Following the introduction at GTC in May of NVIDIA's new Holodeck VR design application, Huang announced early access to Holodeck, the company's intelligent VR platform.
Holodeck allows designers, developers and their customers together from anywhere in the world to discover, build and explore creations in a highly realistic, collaborative and physically simulated VR environment, Huang said.
In a demo, he showed how a team can beam into a highly realistic virtual environment to explore the design of a dazzling McLaren sports car.
NVIDIA has started accepting applications for Holodeck early access. With early access 3D designers can import models from 3dsMax and Maya into Holodeck. They will need a powerful VR-enabled system to get the best experience from Holodeck. Early access will support GeForce GTX 1080 Ti, Quadro P6000 and TITAN Xp GPUs.
Huang also showed a demo - dubbed "Vincent" - from Cambridge Consultants, which trained a neural network on NVIDIA DGX AI supercomputers to turn quick sketches into drawings in the style of a master artist in real time.
With a few strokes of a stylus, a member of the team at Cambridge Consultants was able to draw a stunning landscape. Intrigued, Huang climbed down from the stage to pick up the stylus to sketch a few lines.
In a moment, a stylized profile of a man in the style of Pablo Picasso seemed to snap into focus.
Huang also unveiled a new member of our DRIVE PX family of autonomous vehicle systems. Codenamed Pegasus, it's designed to enable Level 5 driverless vehicles - such as robotaxis that can operate without any human intervention - to go into production.
That's a demanding task, Huang explained. The computational requirements of robotaxis are enormous - perceiving the world through high-resolution, 360-degree surround cameras, radars and lidars, localizing the vehicle within centimeter accuracy, tracking vehicles and people around the car, and planning a safe and comfortable path to the destination.
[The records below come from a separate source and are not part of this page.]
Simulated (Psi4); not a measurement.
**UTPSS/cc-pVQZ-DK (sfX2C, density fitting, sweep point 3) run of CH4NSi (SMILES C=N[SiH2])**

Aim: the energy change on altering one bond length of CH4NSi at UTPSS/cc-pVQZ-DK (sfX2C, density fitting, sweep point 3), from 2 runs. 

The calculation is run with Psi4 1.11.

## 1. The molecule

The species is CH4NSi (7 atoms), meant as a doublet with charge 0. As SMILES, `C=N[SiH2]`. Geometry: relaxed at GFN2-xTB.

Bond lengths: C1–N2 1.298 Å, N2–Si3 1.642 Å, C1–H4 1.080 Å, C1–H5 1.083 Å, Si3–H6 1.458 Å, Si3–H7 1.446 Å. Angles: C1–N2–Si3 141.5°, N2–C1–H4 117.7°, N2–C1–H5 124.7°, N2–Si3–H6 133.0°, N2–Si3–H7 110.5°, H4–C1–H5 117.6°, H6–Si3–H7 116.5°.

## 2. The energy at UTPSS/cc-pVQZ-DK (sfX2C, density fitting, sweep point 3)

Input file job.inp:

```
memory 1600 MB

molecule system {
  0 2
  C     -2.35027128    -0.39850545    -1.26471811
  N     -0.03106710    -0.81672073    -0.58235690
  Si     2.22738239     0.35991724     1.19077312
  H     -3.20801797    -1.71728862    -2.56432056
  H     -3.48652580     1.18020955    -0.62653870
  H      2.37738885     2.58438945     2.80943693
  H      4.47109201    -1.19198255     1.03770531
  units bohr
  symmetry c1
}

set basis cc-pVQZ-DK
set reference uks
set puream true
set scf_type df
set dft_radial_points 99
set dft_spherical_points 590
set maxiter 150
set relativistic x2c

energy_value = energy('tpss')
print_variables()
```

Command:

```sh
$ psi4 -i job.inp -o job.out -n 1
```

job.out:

The computing demands of driverless vehicles are easily 50 to 100 times more intensive than the most advanced cars today.
NVIDIA's new DRIVE PX Pegasus AI computer - roughly the size of a license plate - can replace the entire trunk full of computing equipment used in today's Level 5 autonomous prototypes. Delivering 320 trillion operations per second of computing power, DRIVE PX Pegasus has the AI performance of a 100-server data center, Huang explained.
NVIDIA DRIVE PX Pegasus is powered by four high-performance AI processors. It couples two of NVIDIA's newest Xavier system-on-a-chip processors -- featuring an embedded GPU based on the NVIDIA Volta architecture -- with two next-generation discrete GPUs with hardware created for accelerating deep learning and computer vision algorithms.
|DRIVE PX Pegasus|
|Discrete GPUs||2x Post-Volta|
|CPU Cores||16x NVIDIA Custom ARM|
|GPU Cores||2x Xavier Volta iGPU
& 2x Post-Volta dGPUs
|DL TOPS||320 TOPS|
Pegasus is designed for ASIL D certification -- the industry's highest safety level -- with automotive inputs/outputs, including CAN (controller area network), Flexray, 16 dedicated high-speed sensor inputs for camera, radar, lidar and ultrasonics, plus multiple 10Gbit Ethernet connectors. Its combined memory bandwidth exceeds 1 terabyte per second.
Pegasus will be available to NVIDIA automotive partners in the second half of 2018. NVIDIA DriveWorks software and NVIDIA DRIVE PX 2 configurations are available today for developers working on autonomous vehicles and algorithms.
Intel and its Mobileye automotive unit are also working with German carmaker BMW and U.S. auto supplier Delphi on their own autonomous driving platform due out in 2021. NXP has agreed to be acquired by Qualcomm to form the world's largest auto electronics supplier, while Bosch, the industry's top auto supplier, is working with carmaker Daimler
For its current generation Drive PX2, NVIDIA has said it has 225 customers, including car and truck makers, Tier 1 auto suppliers, high-definition mapping companies, start-ups and research institutions. These customers can make use of PX2-class software when they upgrade to Pegasus chips, NVIDIA said.
These could encompass existing customers Tesla, including its latest Model 3. Others include Volkswagen's Audi A8, the first car to use Level 3 semi-autonomous driving features, Toyota Motor's next-generation autonomous cars and Geely's Volvo business.
Huang also announced NVIDIA will release a software development kit - NVIDIA DRIVE IX, which stands for intelligent experience - for the company's AI co-pilot technologies.
DRIVE IX enables AI to understand sensor data from cameras and microphones inside and outside the car to enable new capabilities, such as facial identification to unlock the car, gaze-tracking to monitor driver distraction and drowsiness, among others.
In other news here at GTC Europe, NVIDIA announced that Deutsche Post DHL, the world's largest mail and logistics company, and ZF, one of the world's largest automotive suppliers, have teamed up to deploy a test fleet of autonomous delivery trucks starting in 2018.
Deutsche Post DHL will outfit its electric light trucks with the ZF ProAI self-driving system, based on NVIDIA DRIVE PX technology, for automating package transportation and delivery, including the "last mile" of deliveries.
Demonstrating how simulation is a vital part of creating autonomous vehicles, Huang showed how our auto team can simulate driving 300,000 miles in five hours by harnessing 8 NVIDIA DGX systems. This "re-sim" system will allow us to virtually drive every paved road in the United States in just two days.
Finally, to bring it all together, Huang showed a demo of Project Isaac, our AI robot simulator, which uses Holodeck to train autonomous machines, teaching a robot to shoot goals with a toy hockey stick.